Beefree SDK customers experienced slowdowns and errors when loading the editors, particularly on the Auth and Utils endpoints. API SDK calls were impacted by slowness and errors.
On Saturday, March 8, 2025, we updated our infrastructure and services to support a multi-region deployment, enabling our SDK to operate across two AWS regions—Dublin, Ireland, and Frankfurt, Germany.
The scheduled maintenance was successfully completed at 11:36 AM EST, with additional adjustments made on March 9 and the morning of March 10 (CET).
However, as traffic increased on Monday, March 10, 2025, the Beefree SDK and Beefree SDK API began experiencing intermittent issues, which later escalated into a stable outage.
During the escalation, we investigated the root cause and explored multiple possible fixes. Given the time constraints and uncertainty of an immediate resolution, we prioritized stability and swiftly redirected traffic to a single region, which restored normal service.
Services are normal with no further detected issues. We are actively monitoring for any residual effects.
The issue was highly traffic-dependent, as no slowdowns or failures were observed in the days prior or during load testing. Autoscaling worked correctly, ruling it out as a contributing factor. The problem originated from the use of shared resources within the EKS cluster, specifically DNS resolution.
A preliminary analysis indicates that the primary cause was a slowdown in CoreDNS within our AWS infrastructure. As traffic surged, CoreDNS pods became overwhelmed with DNS queries, leading to delayed responses. However, CPU and memory usage remained stable, showing no signs of resource exhaustion.

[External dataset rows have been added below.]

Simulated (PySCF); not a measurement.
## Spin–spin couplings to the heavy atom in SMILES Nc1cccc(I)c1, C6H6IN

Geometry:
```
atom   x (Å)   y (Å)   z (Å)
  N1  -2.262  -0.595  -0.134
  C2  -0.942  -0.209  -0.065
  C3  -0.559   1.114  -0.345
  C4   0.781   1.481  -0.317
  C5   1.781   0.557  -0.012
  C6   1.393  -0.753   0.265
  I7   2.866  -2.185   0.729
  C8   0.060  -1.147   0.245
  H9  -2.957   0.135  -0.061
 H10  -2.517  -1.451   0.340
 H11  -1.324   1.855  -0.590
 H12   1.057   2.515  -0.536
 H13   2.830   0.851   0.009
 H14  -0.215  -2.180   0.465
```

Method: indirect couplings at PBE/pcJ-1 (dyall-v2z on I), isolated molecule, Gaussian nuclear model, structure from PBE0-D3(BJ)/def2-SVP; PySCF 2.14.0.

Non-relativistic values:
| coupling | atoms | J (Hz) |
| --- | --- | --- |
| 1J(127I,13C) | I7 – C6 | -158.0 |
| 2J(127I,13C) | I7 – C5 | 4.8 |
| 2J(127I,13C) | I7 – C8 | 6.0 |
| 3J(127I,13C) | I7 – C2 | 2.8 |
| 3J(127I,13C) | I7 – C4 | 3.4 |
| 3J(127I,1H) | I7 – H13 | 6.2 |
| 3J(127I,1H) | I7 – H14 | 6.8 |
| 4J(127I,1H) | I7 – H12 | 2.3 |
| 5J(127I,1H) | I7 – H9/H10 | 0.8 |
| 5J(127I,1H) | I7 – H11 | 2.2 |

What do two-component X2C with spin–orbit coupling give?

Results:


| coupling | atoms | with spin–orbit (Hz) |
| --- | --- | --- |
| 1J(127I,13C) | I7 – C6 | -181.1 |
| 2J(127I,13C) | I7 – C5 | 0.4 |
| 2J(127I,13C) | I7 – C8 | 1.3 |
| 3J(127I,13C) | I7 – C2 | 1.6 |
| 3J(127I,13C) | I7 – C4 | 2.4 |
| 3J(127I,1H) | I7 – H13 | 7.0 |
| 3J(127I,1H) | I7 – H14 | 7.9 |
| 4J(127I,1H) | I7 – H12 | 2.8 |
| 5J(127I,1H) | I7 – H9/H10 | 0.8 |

We are conducting further investigations to validate this finding and ensure there are no additional contributing factors.
10:38 AM EDT
Our monitoring systems triggered phone alerts, notifying developers of the issue. Our automated monitoring service also posted an alert in our internal Slack channel. Internal escalation was officially initiated.
10:41 AM EDT
A cross-functional incident response meeting was held with developers and support team members. It quickly became evident that the issue was causing slowdowns across the entire infrastructure. The team began troubleshooting to identify the root cause.
11:45 AM EDT
The issue was identified as an anomaly in the internal network management of the newly deployed multi-region AWS setup. To mitigate the impact, we redirected all traffic for essential services to a single region (AWS Dublin, Ireland).
12:05 PM EDT
Traffic redirection was fully completed, and infrastructure slowdowns resolved almost immediately. We began monitoring the effectiveness of the solution.
12.35 PM EDT
After 30 minutes of stable monitoring, we officially closed the escalation
Our team is currently conducting a full Root Cause Analysis (RCA) to completely understand the underlying cause. We will post updates here as we continue to receive them, including when the RCA is available upon request from our team.
We will evaluate additional monitoring, testing, and safeguards to prevent recurrence.
We sincerely apologize for the disruption and appreciate your patience. We will provide an update once we complete our analysis.